Green Public Procurement of Steel in India, Japan, and South Korea

Authors: Ali Hasanbeigi, Navdeep Bhadbhade

The global steel industry accounts for around 7% of global greenhouse gas (GHG) emissions and 11% of global CO2 emissions. Substantial cuts in energy demand and CO2 emissions of the global steel industry will be needed by 2030 and thereafter for the world to reach the target of the Paris Climate Agreement: to limit global warming to “well below” 2 ℃.

Governments in India, Japan, and South Korea spend billions of dollars each year on public procurement: the purchase of goods and services by public authorities such as government departments. This large-scale purchasing power gives governments leverage in driving markets toward the development of low-carbon products such as steel used in construction projects.

Green public procurement (GPP) is a policy instrument where public entities seek to procure goods with a reduced environmental impact throughout their lifecycle relative to similar goods that provide the same function. GPP adoption is increasing around the world as national governments, sub-national governments, and multilateral entities develop policies to reduce their carbon footprints and create new low-carbon markets.

This report focuses on three case studies of green public procurement of steel in India, Japan, and South Korea. India, Japan, and South Korea are the 2nd, 3rd, and 6th largest steel-producing countries, respectively. These three countries are among the nations with some of the highest CO2 emissions intensity for their steel industry. This is mainly driven by low share of scrap-based electric arc furnace (EAF) steel production in these countries.

Total steel consumption in Japan and South Korea has remained almost flat in the past decade, while the total steel consumption in India has increased by 63% between 2010 and 2021. It is estimated that steel consumption in India could increase by over four times to around 500 million tonnes (Mt) by 2050. Government-funded construction and infrastructure projects accounted for around 27%, 13%, and 11% of total steel demand in India, Japan, and South Korea in 2019, respectively. The government in these countries can use this purchasing power to stimulate demand for green steel products, especially in India where the share of public procurement of steel is higher.

We estimated the CO2 emissions associated with steel used in public construction projects and the potential impact of a GPP policy to reduce those emissions. Public procurement of steel in India, Japan, and South Korea accounted for approximately 55 Mt CO2, 15 Mt CO2, and 10 Mt CO2 emissions in 2019, respectively. Figure 1 shows the annual CO2 emissions reduction potential resulting from GPP of steel in these three countries.

Figure 1. Annual CO2 emissions reduction potential resulted from GPP of steel in India, Japan, and South Korea

Note: Potential indirect impact assumes that changes in steel plants to reduce CO2 emissions would impact the CO2 intensity of all steel products produced and sold, even to non-government-funded projects.
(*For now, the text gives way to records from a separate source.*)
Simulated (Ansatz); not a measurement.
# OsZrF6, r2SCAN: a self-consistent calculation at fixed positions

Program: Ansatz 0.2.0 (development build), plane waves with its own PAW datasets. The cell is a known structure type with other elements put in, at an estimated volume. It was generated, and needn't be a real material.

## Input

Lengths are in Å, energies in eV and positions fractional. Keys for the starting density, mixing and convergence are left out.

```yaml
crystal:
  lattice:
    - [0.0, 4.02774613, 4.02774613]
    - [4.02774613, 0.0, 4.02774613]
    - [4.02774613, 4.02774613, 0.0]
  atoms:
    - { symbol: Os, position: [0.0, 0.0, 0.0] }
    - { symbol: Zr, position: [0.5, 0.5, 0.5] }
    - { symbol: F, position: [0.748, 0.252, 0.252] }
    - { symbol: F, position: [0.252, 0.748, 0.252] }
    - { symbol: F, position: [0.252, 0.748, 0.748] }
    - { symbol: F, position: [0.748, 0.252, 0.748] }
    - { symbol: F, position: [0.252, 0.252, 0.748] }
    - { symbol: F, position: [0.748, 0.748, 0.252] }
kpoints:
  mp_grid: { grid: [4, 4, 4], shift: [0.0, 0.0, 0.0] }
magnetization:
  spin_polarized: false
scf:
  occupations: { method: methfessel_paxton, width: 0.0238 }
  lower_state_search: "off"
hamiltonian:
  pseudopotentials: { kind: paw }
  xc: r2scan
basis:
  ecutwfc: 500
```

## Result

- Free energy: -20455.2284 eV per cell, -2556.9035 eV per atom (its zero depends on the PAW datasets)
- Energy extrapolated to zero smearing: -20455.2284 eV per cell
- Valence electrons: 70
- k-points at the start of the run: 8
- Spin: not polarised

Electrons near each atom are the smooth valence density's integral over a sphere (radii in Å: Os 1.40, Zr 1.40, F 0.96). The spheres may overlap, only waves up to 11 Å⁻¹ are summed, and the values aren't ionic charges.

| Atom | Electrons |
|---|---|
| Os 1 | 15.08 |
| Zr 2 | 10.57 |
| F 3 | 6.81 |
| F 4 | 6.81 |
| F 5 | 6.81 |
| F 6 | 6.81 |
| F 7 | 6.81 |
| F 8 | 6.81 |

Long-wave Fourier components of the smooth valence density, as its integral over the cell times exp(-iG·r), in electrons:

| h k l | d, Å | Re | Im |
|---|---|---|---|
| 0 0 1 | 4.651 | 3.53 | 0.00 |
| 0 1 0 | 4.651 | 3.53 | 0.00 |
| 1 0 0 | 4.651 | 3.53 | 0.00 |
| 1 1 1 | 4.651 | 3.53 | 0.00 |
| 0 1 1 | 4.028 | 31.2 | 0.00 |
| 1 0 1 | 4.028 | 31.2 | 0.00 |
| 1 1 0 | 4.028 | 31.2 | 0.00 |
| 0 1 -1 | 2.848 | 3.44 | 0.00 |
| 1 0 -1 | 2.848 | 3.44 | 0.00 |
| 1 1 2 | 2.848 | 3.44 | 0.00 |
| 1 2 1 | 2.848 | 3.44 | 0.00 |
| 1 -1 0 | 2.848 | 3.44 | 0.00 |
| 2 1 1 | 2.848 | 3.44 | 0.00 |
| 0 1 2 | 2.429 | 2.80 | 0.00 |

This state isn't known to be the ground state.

While GPP has political support in these three countries, the pace of implementation could be improved. Japan and South Korea already have well-established GPP programs, but they do not include carbon criteria for steel products. India, however, is further behind and needs to further develop and deploy a coherent national GPP policy which also includes carbon criteria for steel products. Some of the challenges include consistent emissions reporting standards, establishing feasible quantitative limits on embodied carbon, decentralized procurement, and carbon leakage.

Applying learnings from international best practices, we make the following recommendations for a GPP policy for steel in India, Japan, and South Korea:

● Accelerate the creation of the life cycle emissions inventory. This is a crucial step to enable reliable reporting of emissions data and the use of environmental impact in bid evaluation.

● The central government should examine international best practices and evaluate different models to promote or ensure the uptake of GPP at the sub-national level, including creating a mandatory federal backstop program similar to carbon pricing; developing robust national GPP program; and encouraging states/provinces and municipalities to adopt GPP through funds or incentives aimed to top-up spending on infrastructure investments that use green steel products.

● National GPP policy should move quickly to prevent fragmented GPP policies across provinces/states and municipalities. It is easier to build a harmonized framework now than in a few years when more sub-national governments will have their own GPP programs.

● Targets should use a two-tiered approach to promote innovation while maintaining feasibility. Targets should be performance-based, preferring whole-project over product-level analysis where possible. Standards should be adjusted at regular intervals to reflect changes in technology to incentivize innovation continually.

● Build a national team to help national and sub-national agencies implement green steel procurement. This team should build expertise on embodied carbon, lifecycle analysis, and tender creation, publish online resources, and act as consultants to public agencies.

● Invest in tools and capacity-building programs that can be used by sub-national governments and private entities that have low administrative capacity. Many provinces/states and cities with smaller bureaucracies do not have the time and resources to invest in training for GPP procurement. This, paired with the significant amount of procurement that happens at the sub-national level, underscores the importance of the national GPP program investing in tools that automate and simplify the implementation of the GPP policy.

● Build out a portfolio of policies that support industrial decarbonization. A carbon border adjustment mechanism (CBAM) can protect green steel manufacturers from competitors whose prices do not reflect negative environmental externalities. Carbon contracts-for-differences (CCfD) can remove uncertainty over future carbon prices. With GPP creating a demand signal for green steel products, loans and grants for manufacturers can close the loop by helping the supply side pay upfront costs for retrofitting and retraining.

GPP can catalyze significant carbon emissions reductions in the steel industry by acting as a signal of durable demand. This complements ongoing industrial decarbonization policies in India, Japan, and South Korea by demonstrating demand for the growing supply of green steel. Together, these policies can make the steel industry in these countries more globally competitive in the growing market of green steel products. This is especially important and timely as other jurisdictions such as the European Union and the U.S. adopt and strengthen their green public procurement policies.